You should give a step by step of how you got that. It looks good. I just dont have the patience to play around with it.
Take the clock widget as an example.
After installing MinimalisticText, add a blank widget to the desktop with the correct size. In this case it's a 1x2 vertical one. It then brings you to a 'Preferences' screen that lets you edit the widget's properties.
First, we uncheck the 'Show background' option. Press OK and see the background is gone. To get to that Preferences window again, click on the widget.
Then you can change the direction of the widget and orientation of the text, etc. But we leave them as they are, coz the current orientation is what we need.
Now select the 'Predefined layout' section and select Custom. It activates the Custom Layout option. Click on it. A Custom Layout editing window pops up.
Remove the unnecessary elements by clicking on them and dragging to the Recycle Bin item (as you do when removing desktop widgets). We need the Hour Text element, so we'll remove the other two.
Now click the '+' button and select the required elements by first clicking on the element section (eg: Battery, Clock, Weather, etc) and then drag the element to the layout above. Here we need the minutes to be displayed as digits, so we select Clock and drag the Minutes (two digits) element.

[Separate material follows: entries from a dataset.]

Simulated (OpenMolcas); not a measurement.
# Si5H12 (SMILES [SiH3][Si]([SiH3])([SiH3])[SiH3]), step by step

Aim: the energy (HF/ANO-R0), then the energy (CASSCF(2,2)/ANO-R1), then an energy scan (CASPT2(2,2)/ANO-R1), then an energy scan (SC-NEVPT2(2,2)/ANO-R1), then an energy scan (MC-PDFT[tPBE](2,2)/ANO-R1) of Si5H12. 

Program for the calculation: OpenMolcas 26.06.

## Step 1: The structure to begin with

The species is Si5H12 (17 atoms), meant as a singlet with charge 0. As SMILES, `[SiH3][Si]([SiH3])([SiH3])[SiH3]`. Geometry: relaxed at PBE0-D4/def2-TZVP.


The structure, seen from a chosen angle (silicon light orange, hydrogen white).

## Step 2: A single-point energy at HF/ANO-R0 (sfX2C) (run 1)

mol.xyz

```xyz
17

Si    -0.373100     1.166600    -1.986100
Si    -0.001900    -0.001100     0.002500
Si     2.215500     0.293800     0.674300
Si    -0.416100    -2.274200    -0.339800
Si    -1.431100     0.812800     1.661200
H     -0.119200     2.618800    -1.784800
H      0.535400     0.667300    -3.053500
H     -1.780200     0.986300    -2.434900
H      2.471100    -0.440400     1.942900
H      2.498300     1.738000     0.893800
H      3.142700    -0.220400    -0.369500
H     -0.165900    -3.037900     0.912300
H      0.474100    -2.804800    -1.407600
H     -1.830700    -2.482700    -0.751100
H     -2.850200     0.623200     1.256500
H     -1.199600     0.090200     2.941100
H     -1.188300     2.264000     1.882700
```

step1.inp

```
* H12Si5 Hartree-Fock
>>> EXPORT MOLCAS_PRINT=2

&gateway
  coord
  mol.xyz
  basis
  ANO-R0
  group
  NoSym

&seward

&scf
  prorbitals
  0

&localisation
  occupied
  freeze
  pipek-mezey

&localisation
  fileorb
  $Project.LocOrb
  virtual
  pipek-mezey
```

Wait, we need a colon between the two elements. So click the + button again, select Misc and drag the Static Text element to the middle of the two. Too add a colon as the static text, click on this new element and in the little tray that pops up, type ':' as the static text and select the style as 'Accented'. (Will explain why later). Also set the style of hour text as Normal and that of Minutes as Non-accented.
We're done here. Click back and then OK to see the new widget. A few more tweaks to be done. Go back to Preferences.
Under 'Text style', set the settings for Normal (the hour), Accented (the colon) and Non-Accented (minutes). In the example below, I've changed the values of Bold, font size and text color. You can also choose font family, blur, etc too. As you can see, we chose the styles like 'Accented' above to give different text formats to different elements.
Tweak this until it looks okay.
Finally, to add more value to the widget, we edit its tap behavior to open up the Alarm when we click on it. For this, just check the 'Start another activity' option under Tab behavior and click on 'Select an activity' to set the desired app.
Sorry if it was too long. Just wanted to be a bit comprehensive. Now that you know the basics, building many other custom and useful widgets won't be hard.